By Brandon Bailey, San Jose Mercury News –

SAN JOSE, Calif. — Bob Gold’s mother had a remarkable life: Born in Hungary, she survived three Nazi concentration camps, married a refugee from Romania and moved to the United States, where she and her husband worked hard and raised two sons.

Rosa Gold died two years ago at the age of 94, but her son wants future great-grandchildren to know her as he did. Earlier this year, the San Francisco advertising executive used a new Facebook app called Evertalk to create an online memorial to his mother, inviting relatives around the world to contribute their memories and photos, too.

“The whole idea is for people to share,” Gold said. “Maybe a cousin or someone has some photos of Mom and Pop that I never saw.”

Almost since the Web began, people have been creating digital memorials for loved ones or even online epitaphs for themselves. While there are several companies that help build and host such sites, Evertalk is aimed at the growing ranks of Facebook users who are already accustomed to sharing messages, photos and other mementos on the giant social network.

“People want to remember their loved ones,” said Russ Hearl, Evertalk’s founder. “As we increasingly live our lives online, new ways to memorialize people have sprung up in different places. I wanted to build something that was aligned with the way people use Facebook today.”

Facebook itself offers some options for commemorating a person’s life, including preserving the timeline of a Facebook user who has died. (Facebook will also delete a deceased person’s profile at a family member’s request.) Once a timeline is preserved, or put into “memorialized” status, only their Facebook friends can view it and post new messages.

 

One thing Evertalk can’t do is incorporate messages, photos or other material that the subject of the memorial may have posted on their Facebook timeline before dying. Facebook doesn’t let third parties take over someone’s account or alter someone’s timeline after that person dies.

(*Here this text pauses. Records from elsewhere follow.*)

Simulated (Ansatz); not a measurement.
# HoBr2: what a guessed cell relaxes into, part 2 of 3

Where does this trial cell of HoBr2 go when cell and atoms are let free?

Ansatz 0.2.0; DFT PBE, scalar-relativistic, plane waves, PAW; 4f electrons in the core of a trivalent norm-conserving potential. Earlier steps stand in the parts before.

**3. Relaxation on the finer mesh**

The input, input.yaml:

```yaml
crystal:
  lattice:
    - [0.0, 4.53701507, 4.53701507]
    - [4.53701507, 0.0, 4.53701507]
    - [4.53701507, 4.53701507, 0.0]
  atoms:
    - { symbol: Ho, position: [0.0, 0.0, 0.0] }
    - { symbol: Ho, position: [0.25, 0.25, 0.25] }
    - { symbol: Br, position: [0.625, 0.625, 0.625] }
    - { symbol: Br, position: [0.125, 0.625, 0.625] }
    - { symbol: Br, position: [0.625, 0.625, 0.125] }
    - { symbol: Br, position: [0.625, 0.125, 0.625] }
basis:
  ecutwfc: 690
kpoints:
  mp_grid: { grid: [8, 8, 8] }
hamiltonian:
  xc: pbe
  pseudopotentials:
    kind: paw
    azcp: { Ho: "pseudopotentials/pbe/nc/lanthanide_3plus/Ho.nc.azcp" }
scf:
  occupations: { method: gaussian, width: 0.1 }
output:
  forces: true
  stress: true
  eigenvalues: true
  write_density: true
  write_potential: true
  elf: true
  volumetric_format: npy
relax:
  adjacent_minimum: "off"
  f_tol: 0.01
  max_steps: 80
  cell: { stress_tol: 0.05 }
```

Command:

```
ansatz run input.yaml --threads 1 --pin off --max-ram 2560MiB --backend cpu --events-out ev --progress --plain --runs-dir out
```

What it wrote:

That’s why some experts urge people to make arrangements for handing their passwords to a trusted person when they die. Evan Carroll, co-author of the book “Your Digital Afterlife,” believes people should consider what will happen to all the digital files, photos and other material they keep in password-protected accounts on sites such as Facebook, Google’s Gmail or Yahoo’s Flickr.

Since the policies of each company can vary, Carroll warned, “if you choose not to plan ahead, you have no guarantees about what happens to your digital assets.” Carroll’s blog, “The Digital Beyond,” maintains a list of online services, including Legacy Locker and SecureSafe, that let users store passwords, copies of digital files and messages that will be emailed or otherwise distributed to loved ones when they die.

Some online services will even help people create their own memorial pages—with autobiographical stories, photos, letters to loved ones and instructions about funeral arrangements.

“Define your legacy and tell your story your own way,” says a promotional video for Bcelebrated.com, which lets a user designate certain people who may access the site when the user dies. The service will then send prearranged emails to notify others, along with passwords allowing them to view private letters or pages.

“We wanted to enable people to start preparing these things when they’re healthy and able to do it,” said co-founder Debra Joy, who added that Bcelebrated has about 500 registered accounts and is currently “in conversation with a large media company that wants to acquire us.”

Even while the idea of sharing memories online is appealing, a digital tribute may not last forever. Internet technology changes constantly, and so do many businesses.

One San Francisco startup called 1000memories launched two years ago with the goal of helping people create Web-based memorials for loved ones. The company has since changed its focus to helping people digitize old photos and store them in online albums to share with others.

Even so, Carroll echoed Hearl in saying that interest in online memorials is growing, as people spend more and more time online. “People want to feel connected when they have a loss,” he added.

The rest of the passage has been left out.